But the germ of the work, and in many respects the best of its fruit, is the Preliminary Discourse, in which the object and design are set forth in the style of those essays for which Lord Brougham is so famous, and which he has written so well,elegant, copious, and plausible, even when not convincing, distinguished for an easy handling of the subject, and for variety of remark and illustration. It is on the advantage of political science, and is devoted to the proof and illustration of the importance of knowledge as a political element in society, setting forth the benefit of some sort of provision for its extension among the great body of the people who are to profit by it, and exposing the evils which they are said to suffer on account of their ignorance of affairs of state. The pleasant picture which it presents of the future, when the miseries of war, the folly of bad measures, the violence of party, the injustice of prejudice, and even the narrowness of patriotism, are all to be cured by the prevalence of political knowledge and by the habit of political action, it would be impossible to exhibit so effectively as it appears in this discourse. As we hardly feel called upon to reproduce the whole essay, we will only refer to it as containing the brightest and best stored magazine of implements for those who have occasion for that line of argument. One part, however, we cannot bear to pass over, in which the common propensity to indulge in political speculation is considered, and a multitude of advantages deduced from the practice. In the first place, the science of politics is represented as capable of being one of the most certain of sciences, which is contrary, we confess,

to the prevalent opinion, and, as a natural consequence, the conclusions of the philosophers may be expected to be of the greatest use in the construction and working of governments. Various objections, such as that of the danger of weakening the attachment of the people for existing institutions, arising out of the contemplation of conflicting forms of polity, and of thus unsettling the foundations of government, are gently, but decidedly, put aside; and knowledge, particularly political knowledge, is exalted as the palladium of the State. An extraordinary and particular enjoyment is attributed to the pursuit of political speculations, quite sufficient to satisfy any of those practical utilitarian American skeptics, who might be inclined to push their inquiries too far as to the value of such lucubrations, even including those with which we propose to edify our readers. We only hope that the pleasure extends to the reading, as well as to the making, of such reflections; in that case, the advantage on which Lord Brougham dwells will not fail to be recognized.
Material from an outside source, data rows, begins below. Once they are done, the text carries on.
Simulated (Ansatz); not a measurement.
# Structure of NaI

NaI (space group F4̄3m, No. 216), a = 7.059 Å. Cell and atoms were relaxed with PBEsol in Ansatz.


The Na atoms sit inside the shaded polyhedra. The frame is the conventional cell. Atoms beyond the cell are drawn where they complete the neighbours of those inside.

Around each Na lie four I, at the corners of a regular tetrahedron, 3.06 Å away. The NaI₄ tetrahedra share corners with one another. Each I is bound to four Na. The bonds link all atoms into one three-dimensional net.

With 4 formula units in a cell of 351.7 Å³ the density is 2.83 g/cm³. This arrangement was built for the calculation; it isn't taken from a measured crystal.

In one respect, the importance of knowledge as a political element is not only not exaggerated, but not even fully appreciated; we mean that knowledge of the opinions of others, and that general and mutual action and reaction of one mind upon another, which results in and accompanies the formation of Public Opinion. The division of governments into aristocracies, monarchies, and republics was well enough once; but in modern times, the only classification of any consequence is that relating to the nature, the existence, or the possibility of a Public Opinion in communities, and its means of making itself known. Differences in this respect are those which appear to travellers and spectators as practically the most vital and important in the condition of different countries. They shape the policy of governments, and determine the means by which political action is carried on; for these means, when Public Opinion exists and is free to manifest itself, are substantially the same. Whatever the form of the government, this is its essence. Whether it is a government of the few or the many, depends upon the extent to which a Public Opinion is established in any community, and known to exist by those who entertain it. Ideas always become more intense

by being shared by many minds; and especially in politics, it is all important that it be known that ideas are backed by numbers. Oppression is easily exercised over multitudes, so long as the resistance it excites is confined to the individual; but as soon as the feeling of each one is known to all, it becomes impossible. That a Public Opinion, worthy of the name, exists at all in a nation, that is, that the whole or a large portion are disciplined into harmony of feeling, is a sure sign of a high state of civilization; and it proves the exist ence of good government. Such a union, and the knowledge of it, are the most powerful of all political instruments in the hands of government or people. But the union which is predominant in politics is a union of interests, and of interests alone; for the nature of political association represents nothing more. Very little instruction is needed to give men a knowledge of their own interests. Whether this union of opinion is wise or foolish, based on knowledge or ignorance, truth or falsehood, whether its objects are just or unjust, provided it exists and is known to exist, it must prevail in politics, for there is nothing but itself to control or to reform it.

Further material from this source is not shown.